Voters Approve New Fire Boat Purchase
At a Town Meeting on Dec. 6, residents approved the purchase of a new fire boat for $645,000. The boat will replace the current boat, which is over 20 years old.
Around 50 people showed up at Town Hall on Dec. 6 to vote by voice to approve the purchase and capital project appropriation of $645,000 pursuant to a five-year lease agreement. Clinton Emergency Management Director Michael Neff said the boat would be paid off over a five-year period.
The boat is a 32-foot aluminum vessel that Clinton that Neff said the town should have in its possession by next Fall, though he didn’t know an exact date.

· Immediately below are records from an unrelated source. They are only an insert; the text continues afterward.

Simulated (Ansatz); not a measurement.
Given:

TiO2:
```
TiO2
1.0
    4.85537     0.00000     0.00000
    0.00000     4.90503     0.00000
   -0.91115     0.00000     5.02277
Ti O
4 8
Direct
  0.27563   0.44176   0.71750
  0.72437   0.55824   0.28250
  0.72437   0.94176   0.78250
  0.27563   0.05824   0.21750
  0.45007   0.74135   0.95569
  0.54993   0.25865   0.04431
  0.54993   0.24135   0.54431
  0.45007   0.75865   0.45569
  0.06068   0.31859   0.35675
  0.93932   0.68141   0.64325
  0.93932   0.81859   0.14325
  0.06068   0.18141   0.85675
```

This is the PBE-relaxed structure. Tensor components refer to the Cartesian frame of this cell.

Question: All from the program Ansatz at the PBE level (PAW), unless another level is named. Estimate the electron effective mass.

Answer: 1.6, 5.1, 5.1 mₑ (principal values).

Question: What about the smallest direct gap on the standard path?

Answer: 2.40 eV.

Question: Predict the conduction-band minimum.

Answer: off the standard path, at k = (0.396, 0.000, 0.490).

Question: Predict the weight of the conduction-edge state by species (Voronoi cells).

Neff said that the current boat, which the department has had for over 20 years, will be sold to offset some of the cost of the new boat. Neff said the new boat should last about 20 years.
“We’ve got 21 years out of the current boat, which is aluminum in salt water. We take good care of the boats to get the most out of it,” Neff said. The current boat will be used this summer for the last time as the department waits for the new boat to come in.
As a shoreline town, having a boat that can respond to an emergency on the water is something of obvious importance. Neff said that in the last year, the boat responded to about 30 to 40 emergency calls and many more non-emergency call outs.
“That boat was out on the water all the time. Anything you can think of we respond to,” Neff said.
While the vote to approve the purchase was unanimous, Art Kuever spoke about how he was disappointed with the process the town followed in bringing the boat purchase to a vote. Kuever said that since the boat purchase was such a large amount, he disagreed with the vote being done via a town meeting, which typically gets less turnout than a referendum.